$A^3 = A^2$ How can $A$'s minimal polynomial look like?

Question

Let $K$ be a field and $A \in K^{n \times n}$ a matrix with $A^3 = A^2$. How can $A$'s minimal polynomial $\mu_A$ look like?

The only possibilities I could think of are

1. $A = 0$. Then the characteristic polynomial is $P_A(t) = -t^n$.
2. $A = E$, where $E$ is the $n \times n$ identity matrix. Then the characteristic polynomial is $P_A(t) = (1 -t)^n$.

I am surely missing some possibilities. How can I draw a conclusion about the minimal polynomial from characteristic polynomial, knowing that the exponents in the first are the sizes of the largest Jordan blocks.

Answer 1

Let $m(x)$ be the minimal polynomial. Because of Hamilton-Cayley's theorem, we have $m(x) | x^3-x^2$.
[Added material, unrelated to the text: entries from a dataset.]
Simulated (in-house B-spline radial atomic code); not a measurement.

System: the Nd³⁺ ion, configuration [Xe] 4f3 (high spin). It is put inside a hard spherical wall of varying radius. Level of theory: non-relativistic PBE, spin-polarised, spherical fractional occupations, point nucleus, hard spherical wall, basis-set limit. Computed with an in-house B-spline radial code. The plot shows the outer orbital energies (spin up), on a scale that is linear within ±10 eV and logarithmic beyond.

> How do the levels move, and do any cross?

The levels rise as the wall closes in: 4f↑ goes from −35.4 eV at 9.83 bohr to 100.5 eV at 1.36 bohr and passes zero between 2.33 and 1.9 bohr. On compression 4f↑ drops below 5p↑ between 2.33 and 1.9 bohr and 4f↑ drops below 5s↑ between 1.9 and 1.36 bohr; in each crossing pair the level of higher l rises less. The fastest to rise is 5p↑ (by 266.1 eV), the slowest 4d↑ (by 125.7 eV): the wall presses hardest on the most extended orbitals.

So $m(x)$ can be $x,x-1$ (as you said) , but also

• $x(x-1)$ for example in $$\begin{bmatrix} 1 & 0 \\ 0 & 0 \end{bmatrix}$$
• $x^2$ for example in $$\begin{bmatrix} 0 & 1 \\ 0 & 0 \end{bmatrix}$$
• $x^2(x-1)$ for example in $$\begin{bmatrix} 1 & 0 & 0 \\ 0 & 0 & 1 \\ 0 & 0 & 0 \end{bmatrix}$$

In general, given a polynomial $p$ such that $p(A)=0$ any $m(x) | p(x)$ can be $A$'s minimal polynomial.